Ling Yan Zhou, Petitioner, v. Loretta E. Lynch, United States Attorney General, Respondent.

15-2076 NAC

Decided: July 14, 2016

PRESENT: ROBERT A. KATZMANN, Chief Judge, DENNIS JACOBS, SUSAN L. CARNEY, Circuit Judges. FOR PETITIONER: Vlad Kuzmin, Kuzmin & Associates, P.C., New York, New York. FOR RESPONDENT: Benjamin C. Mizer, Principal Deputy Assistant Attorney General; John W. Blakely, Assistant Director; W. Daniel Shieh, Trial Attorney, Office of Immigration Litigation, United States Department of Justice, Washington, D.C.

SUMMARY ORDER

Petitioner Ling Yan Zhou, a native and citizen of the People's Republic of China, seeks review of a May 29, 2015, decision of the BIA affirming a November 5, 2013, decision of an Immigration Judge (“IJ”) denying Zhou's application for asylum, withholding of removal, and relief under the Convention Against Torture (“CAT”). In re Ling Yan Zhou, No. A205 050 698 (B.I.A. May 29, 2015), aff'g No. A205 050 698 (Immig. Ct. N.Y. City Nov. 5, 2013). We assume the parties' familiarity with the underlying facts and procedural history in this case.

We have reviewed the IJ's decision as modified by the BIA, i.e., minus the IJ's pretermission of Zhou's asylum application as untimely. See Xue Hong Yang v. U.S. Dep't of Justice, 426 F.3d 520, 522 (2d Cir. 2005). The applicable standards of review are well established. See 8 U.S.C. § 1252(b)(4)(B); Xiu Xia Lin v. Mukasey, 534 F.3d 162, 165-66 (2d Cir. 2008). For asylum applications like Zhou's, governed by the REAL ID Act, the agency may, “[c]onsidering the totality of the circumstances ․ base a credibility determination on the demeanor, candor, or responsiveness of the applicant or witness, the inherent plausibility of the applicant's or witness's account,” and inconsistencies in an applicant's statements and other record evidence “without regard to whether” they go “to the heart of the applicant's claim.” 8 U.S.C. § 1158(b)(1)(B)(iii); Xiu Xia Lin, 534 F.3d at 163-64. As discussed below, substantial evidence supports the IJ's adverse credibility determination.

The IJ reasonably relied on her observations of Zhou's demeanor. Particular deference is given to the trier of fact's assessment of demeanor, Majidi v. Gonzales, 430 F.3d 77, 81 n.1 (2d Cir. 2005), and the record supports the IJ's finding, as Zhou gave numerous nonresponsive answers to simple questions.

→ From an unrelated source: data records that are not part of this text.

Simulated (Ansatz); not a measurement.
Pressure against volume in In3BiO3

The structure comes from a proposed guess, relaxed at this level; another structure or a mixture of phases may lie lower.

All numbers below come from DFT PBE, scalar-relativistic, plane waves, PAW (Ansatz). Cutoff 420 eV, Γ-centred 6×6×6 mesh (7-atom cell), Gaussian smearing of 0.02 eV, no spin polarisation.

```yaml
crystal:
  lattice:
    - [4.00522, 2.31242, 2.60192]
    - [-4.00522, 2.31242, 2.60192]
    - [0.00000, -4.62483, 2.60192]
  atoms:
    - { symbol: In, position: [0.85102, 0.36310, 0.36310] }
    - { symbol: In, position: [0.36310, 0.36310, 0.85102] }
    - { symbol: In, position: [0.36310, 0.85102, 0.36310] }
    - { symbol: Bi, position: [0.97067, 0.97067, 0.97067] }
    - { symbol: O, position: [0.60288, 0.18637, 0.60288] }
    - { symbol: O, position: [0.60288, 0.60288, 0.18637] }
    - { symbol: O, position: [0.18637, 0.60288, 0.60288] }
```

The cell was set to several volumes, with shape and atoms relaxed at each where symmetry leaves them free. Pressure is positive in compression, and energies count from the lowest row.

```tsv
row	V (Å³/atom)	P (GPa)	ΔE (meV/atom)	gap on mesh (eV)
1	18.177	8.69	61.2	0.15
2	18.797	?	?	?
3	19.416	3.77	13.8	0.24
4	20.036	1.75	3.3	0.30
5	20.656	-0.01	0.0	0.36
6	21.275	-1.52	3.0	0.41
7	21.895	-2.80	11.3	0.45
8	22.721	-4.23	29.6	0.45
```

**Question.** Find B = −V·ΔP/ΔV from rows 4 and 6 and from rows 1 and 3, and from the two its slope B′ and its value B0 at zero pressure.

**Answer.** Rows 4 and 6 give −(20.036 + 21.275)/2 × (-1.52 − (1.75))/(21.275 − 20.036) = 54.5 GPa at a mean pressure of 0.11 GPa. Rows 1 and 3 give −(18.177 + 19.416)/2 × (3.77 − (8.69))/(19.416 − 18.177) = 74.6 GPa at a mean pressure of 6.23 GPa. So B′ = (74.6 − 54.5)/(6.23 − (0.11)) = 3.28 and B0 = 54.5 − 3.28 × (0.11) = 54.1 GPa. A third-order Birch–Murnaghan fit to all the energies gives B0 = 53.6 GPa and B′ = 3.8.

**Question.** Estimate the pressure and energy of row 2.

The IJ reasonably relied on inconsistencies that further support both the demeanor finding and the adverse credibility determination as a whole. Li Hua Lin v. U.S. Dep't of Justice, 453 F.3d 99, 109 (2d Cir. 2006). Zhou testified that her mother was with her during her forced abortion, after which she took Zhou home. Zhou's mother's letter stated Zhou had an abortion, but did not mention that she was with Zhou for the procedure. See Xiu Xia Lin, 534 F.3d at 166 n.3 (holding that “[a]n inconsistency and an omission are ․ functionally equivalent” for credibility purposes). The IJ was not required to credit Zhou's explanation, as she was unable to explain the omission. Majidi, 430 F.3d at, 80. The IJ found that this inconsistency undermined the crux of Zhou's claim because her mother was the only person who could corroborate whether Zhou had an abortion. See Xian Tuan Ye v. DHS, 446 F.3d 289, 294-95 (2d Cir. 2006).

The adverse credibility determination is also supported by a second inconsistency. On cross examination, the Government asked Zhou when she last had her IUD examined. Zhou initially stated September 2001, but when asked corrected to September 2011. In the absence of the demeanor issues, a reasonable factfinder might easily have accepted Zhou's explanation that she merely misspoke. Majidi, 430 F.3d at 80. However, the IJ emphasized (and the record confirms) that Zhou gave minimal, stilted answers to many questions, and supplied detail only as to the abortion suggesting that Zhou was “testifying from a script rather than from experience.” Li Hua Lin, 453 F.3d at 109.

Finally, the IJ reasonably concluded that Zhou's corroborating evidence was insufficient to rehabilitate her discredited testimony. Biao Yang v. Gonzales, 496 F.3d 268, 273 (2d Cir. 2007). The letter from Zhou's mother omitted mention that she was present for the abortion (as Zhou testified). The IJ reasonably gave limited weight to the only other evidence directly corroborating Zhou's claim, a letter from her aunt that provided no details and did not state that the aunt was present for any of the events in question.

Given inconsistencies in Zhou's testimony, as well as Zhou's poor demeanor and lack of corroborating evidence, we conclude that the “totality of the circumstances” supports the adverse credibility determination. See Xiu Xia Lin, 534 F.3d at 167. That determination is dispositive of asylum, withholding of removal, and CAT relief because all three forms of relief relied on the same factual predicate. See Paul v. Gonzales, 444 F.3d 148, 156 (2d Cir. 2006).

For the foregoing reasons, the petition for review is DENIED. As we have completed our review, any stay of removal that the Court previously granted in this petition is VACATED, and any pending motion for a stay of removal in this petition is DISMISSED as moot. Any pending request for oral argument in this petition is DENIED in accordance with Federal Rule of Appellate Procedure 34(a)(2), and Second Circuit Local Rule 34.1(b).